Monday, 17 June 2013

Arriving in Swaziland

I drove the two hundred and fifty miles from Pretoria to Swaziland in the new Bedford half-ton pick-up to begin my work as Director of the Usuthu Mission in September 1951.  Apart from Wilmot Jali, the parish priest, his wife Rosina and the few labourers employed on the mission, I found the congregation at the Mission on strike.  They had vowed never to enter the church again.

The Diocese of Zuluand, based at Eshowe, three hundred miles away in Natal, was congratulating itself on its decision to keep only 120 acres for the mission and to sell the other 5,000 acres to the Swazi Nation at half the normal price.  The nation was far from being grateful.  The diocese was unaware that the land had been given free of charge to Jekeseni (Jackson, missionary at Usuthu in the 1890s) by Mbandzeni, the Paramount Chief and the father of Sobhuza II, who succeeded him in 1900 and remained Paramount Chief until the 1980s.  They were saying, “Your neighbour’s wife has a new baby but she has no milk.  You lend him a cow.  Two years later, the baby is weaned.  Does he then sell it back to you?”  Everything depended on good relations between the Church and the Swazi nation. I sent a telegram to the bishop saying “Please cancel sale or I will return to Pretoria.”  He did so and I stayed.  The strike was over. 

The Usuthu Mission was responsible for the work of the Anglican Church in half the country.  Its centre was a small church in the Malkerns Valley built before World War I, a primary school and two new rondavels (round huts).  One was to be our living quarters.  The other our bedroom.  Later we built a small house.  The Usuthu had been closed as a mission station in 1913 because of malaria and was now an outstation of Manzini, the Place of Waters.

This was to become the home of the Mirfield Old Students’ Mission to Swaziland for the next ten years.  The first Old Student to serve was Anthony Molesworth who had been a curate at St Mary’s, Blyth, in Newcastle diocese.  He was a great linguist and storyteller but not all his stories were printable.  Others who joined later were Peter Burtwell and Anthony Salmon. 

Paramount Chief Sobhuza and Donald
Sobhuza was a wise ruler in an age when autocracy was already out of date.  He moved with ease in an out of traditional Swazi culture and language into the modern world.  Fortunately he agreed to attend my unveiling and came with his indunas (advisers) in colourful Swazi dress and an appropriate wife out of the hundred he had acquired.  He spoke perfect Swazi and English.  Sobhuza graciously welcomed me but said pointedly that the Anglican Church had so far done very little with the land his father had given us.  His followers seemed to agree.  I chose a Swazi proverb with which to open my reply.  ‘The mouth can cross even a river in flood.’  If your people and we can work together, there may be something to see in a few years’ time.  Six years later I referred to this meeting when speaking at the official opening of St Christopher’s school.                                     

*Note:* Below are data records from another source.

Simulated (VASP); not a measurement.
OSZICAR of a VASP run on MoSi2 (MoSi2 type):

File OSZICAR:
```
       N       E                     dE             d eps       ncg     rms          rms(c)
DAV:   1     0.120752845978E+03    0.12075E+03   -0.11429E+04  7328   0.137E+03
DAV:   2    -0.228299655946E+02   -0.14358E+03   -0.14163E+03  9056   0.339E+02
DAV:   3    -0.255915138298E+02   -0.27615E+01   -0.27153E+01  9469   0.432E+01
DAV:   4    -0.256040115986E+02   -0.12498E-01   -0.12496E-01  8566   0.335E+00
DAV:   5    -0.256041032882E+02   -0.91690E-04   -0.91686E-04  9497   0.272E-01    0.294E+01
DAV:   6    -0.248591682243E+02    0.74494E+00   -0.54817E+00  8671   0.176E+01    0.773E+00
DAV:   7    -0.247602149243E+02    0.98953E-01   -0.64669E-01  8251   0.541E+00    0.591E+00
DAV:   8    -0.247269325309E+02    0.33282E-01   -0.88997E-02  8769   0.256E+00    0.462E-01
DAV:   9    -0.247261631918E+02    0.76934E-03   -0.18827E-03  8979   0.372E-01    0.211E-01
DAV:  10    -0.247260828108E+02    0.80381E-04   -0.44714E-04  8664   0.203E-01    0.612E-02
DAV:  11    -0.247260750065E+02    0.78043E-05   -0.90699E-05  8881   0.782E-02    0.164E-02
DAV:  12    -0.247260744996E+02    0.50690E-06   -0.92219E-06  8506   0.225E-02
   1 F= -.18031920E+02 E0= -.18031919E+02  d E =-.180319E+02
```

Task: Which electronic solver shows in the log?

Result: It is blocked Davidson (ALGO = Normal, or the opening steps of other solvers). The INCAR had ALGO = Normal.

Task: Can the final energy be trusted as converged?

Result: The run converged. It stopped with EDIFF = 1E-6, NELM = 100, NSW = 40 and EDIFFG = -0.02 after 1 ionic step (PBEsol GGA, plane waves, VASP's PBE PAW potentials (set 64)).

The Malkerns Valley was dramatic.  To the west, the slopes of the Drakensberg mountains, which Usuthu Forests was just beginning to cover with pine trees.  Eastwards you looked across the lowveld to the Lebombo mountains, 50 miles away marking the border of Mozambique.  Alongside us flowed the Great Usuthu River, which provided us with constantly replenished building sand.  Work was just beginning on the Malkerns irrigation scheme, which was to turn the whole valley into rice paddies and citrus orchards.  Over the next 20 years the trees would provide all the electricity the country needed and also irrigate vast acres of rice.

A Zulu priest, Wilmot Jali was in charge of the parish.  His wife Rosamund was the very competent head of the primary school.  Bit by bit we managed to get the church going again.  The parish covered the southern half of Swaziland but little was happening except at the Usuthu, Mankaiana and Hlakikulu.  There was an old and decrepit mission station at Endlozana, just across the Transvaal border in South Africa.  I had a motor scooter and went off on a 120 mile trip once a month.
Many Swazi were polygamous.  Most men went as migrant labourers to the Johannesburg gold mines, which then employed 350,000 men, creaming off the most go-ahead from Swaziland, Lesotho, Zululand, Mozambique and Malawi.

Men and boys did the ploughing with oxen, other agricultural work was done by women.  As the boys were herding cattle for the five months when the maize was growing, few of them got very far at school.  The top classes were mainly girls:  western culture came into Swaziland through women.  It was the other way round in Malawi.  Gardens there are tilled by hoe and that is women’s work, so the boys went to school.